A crucial problem for an information extraction system is the disambiguation of the recognized named entities. Suppose you’ve got a vocabulary of phrases and key words for the entity in question, and a grammar containing various structural templates corresponding to different syntactic patterns of the entity and relying on the words and phrases from the vocabulary. This model roughly corresponds to our NLP-system exploited in Ontos. The immediately arising problem is that these templates are applied independently and allow for intersection of entities generated by different templates.
Take the string (1) as an input for such a model.
(1) President of Kimberly Clark Corporation Steven R. Kalmanson
When we apply all the variety of templates from the grammar, we’ll have a piled up tile of annotations subsecting and intersecting with each other.
For sure this picture is not what we’d like to get as an output. Rather, we’d like to see a finely plain structure of annotations without any intersections. Moreover, on the above picture there are some annotations that should remain in the new structure, and annotations (specifically all others) which we wouldn’t like to see any more in our lives. So how to rule out the incorrect annotations?

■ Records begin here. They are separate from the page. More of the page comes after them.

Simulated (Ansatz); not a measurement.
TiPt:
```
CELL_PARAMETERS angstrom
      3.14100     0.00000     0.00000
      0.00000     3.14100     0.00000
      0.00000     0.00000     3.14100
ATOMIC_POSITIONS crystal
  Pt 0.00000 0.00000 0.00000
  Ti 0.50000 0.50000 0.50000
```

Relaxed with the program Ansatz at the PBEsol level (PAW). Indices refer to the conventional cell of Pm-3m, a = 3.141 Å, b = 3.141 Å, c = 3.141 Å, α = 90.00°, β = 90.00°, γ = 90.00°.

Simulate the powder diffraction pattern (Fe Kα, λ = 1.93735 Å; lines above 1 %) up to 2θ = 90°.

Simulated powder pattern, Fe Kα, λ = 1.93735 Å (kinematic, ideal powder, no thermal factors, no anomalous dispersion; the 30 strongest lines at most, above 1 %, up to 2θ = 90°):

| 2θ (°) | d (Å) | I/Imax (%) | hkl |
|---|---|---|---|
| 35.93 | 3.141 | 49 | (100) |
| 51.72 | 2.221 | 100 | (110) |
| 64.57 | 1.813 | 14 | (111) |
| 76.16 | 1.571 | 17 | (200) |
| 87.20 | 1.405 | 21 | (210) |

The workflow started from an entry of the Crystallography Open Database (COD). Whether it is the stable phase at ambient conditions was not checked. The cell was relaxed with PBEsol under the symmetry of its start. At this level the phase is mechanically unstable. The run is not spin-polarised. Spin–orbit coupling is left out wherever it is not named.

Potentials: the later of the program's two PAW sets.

The solution developed in our team is the following. Recall that each annotation from the above picture arises from a specific template, and every template is motivated by some heuristics. Then some heuristics are relyible in a wide range of cases as they usually give a correct output, and some heuristics are not: we can pin our hopes on them only if we don’t have any stronger one at hand. Consequently we can rank our heuristics by assigning different weights to the templates used in our grammar. The more trustworthy is a template, the higher rank it gets.
Besides, for each type of conflict we will use a resolving rule formulated with respect to the weights of the annotations in conflict. These rules will constitute a special module called Minimization. After Minimization is applied, we get the desired output.
So that’s how it works. Although sometimes we get an incorrect analysis (when the ranking of specific templates occasionally goes wrong or when the correct hypothesis is absent), we never get intersections.